We do not require the appellant in the present case to meet the notice requirement since that would be unfair; however, notice and the unavailability of the out-of-court declarant due to death, insanity, absence from the jurisdiction, pleading of the Fifth Amendment, or other reasons outside the control of the proffering party will in all future cases be necessary to invoke this exception.

While we agree with appellant that a statement which would subject its declarant to criminal penalties is not inherently more unreliable than a statement which would subject its declarant to property or pecuniary injury, we can nonetheless envisage that the application of an iron-clad exception admitting statements against penal interest will mechanically be applied when sufficient indicators of reliability are not present. A large number of statements against penal interest come from the confines of the jailhouse and may be nothing more than jailhouse bravado. However, when the trial court is faced with the choice of allowing the testimony or losing its benefits entirely, it must examine the circumstances and determine if it is so unreliable as to mandate exclusion. The court should consider any possible self interest for the declarant to make the statement, the trustworthiness of the witness testifying as to the statement, the presence of any evidence tending to corroborate the truth of the statement, and any other factors bearing on the reliability of the evidence proffered.

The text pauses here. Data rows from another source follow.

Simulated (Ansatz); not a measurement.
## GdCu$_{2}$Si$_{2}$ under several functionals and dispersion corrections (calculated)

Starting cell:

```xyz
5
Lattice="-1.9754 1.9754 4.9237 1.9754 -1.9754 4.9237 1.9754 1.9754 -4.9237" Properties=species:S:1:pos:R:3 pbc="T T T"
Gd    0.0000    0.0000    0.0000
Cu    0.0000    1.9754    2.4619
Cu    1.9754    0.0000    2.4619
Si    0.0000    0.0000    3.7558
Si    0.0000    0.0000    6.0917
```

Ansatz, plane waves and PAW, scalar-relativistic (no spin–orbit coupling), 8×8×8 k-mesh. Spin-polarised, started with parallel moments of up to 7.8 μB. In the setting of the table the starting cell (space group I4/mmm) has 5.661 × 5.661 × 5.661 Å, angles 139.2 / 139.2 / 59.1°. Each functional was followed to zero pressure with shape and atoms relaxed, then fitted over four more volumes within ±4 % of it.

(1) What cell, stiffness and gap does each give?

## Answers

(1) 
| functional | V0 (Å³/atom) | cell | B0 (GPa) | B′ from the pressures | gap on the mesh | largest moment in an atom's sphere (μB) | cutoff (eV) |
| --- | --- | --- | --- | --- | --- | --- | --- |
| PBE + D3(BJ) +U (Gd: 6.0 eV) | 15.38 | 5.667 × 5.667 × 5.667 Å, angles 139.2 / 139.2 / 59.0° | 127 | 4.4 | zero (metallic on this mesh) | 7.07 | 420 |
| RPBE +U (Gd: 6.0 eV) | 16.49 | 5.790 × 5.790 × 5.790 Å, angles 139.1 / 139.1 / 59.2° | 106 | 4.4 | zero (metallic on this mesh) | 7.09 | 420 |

We are not overruling our previous adoption of exceptions to hearsay exclusion in West Virginia, but if any statement is clearly unreliable hearsay it is not admissible even though it falls within a specific exception since all exceptions to hearsay are based on the assumption that something about their form or the circumstances surrounding their utterance clothe them with sufficient indicia of reliability to counter our presumption that all hearsay is inherently unreliable. The recognized exceptions are only presumed to be reliable.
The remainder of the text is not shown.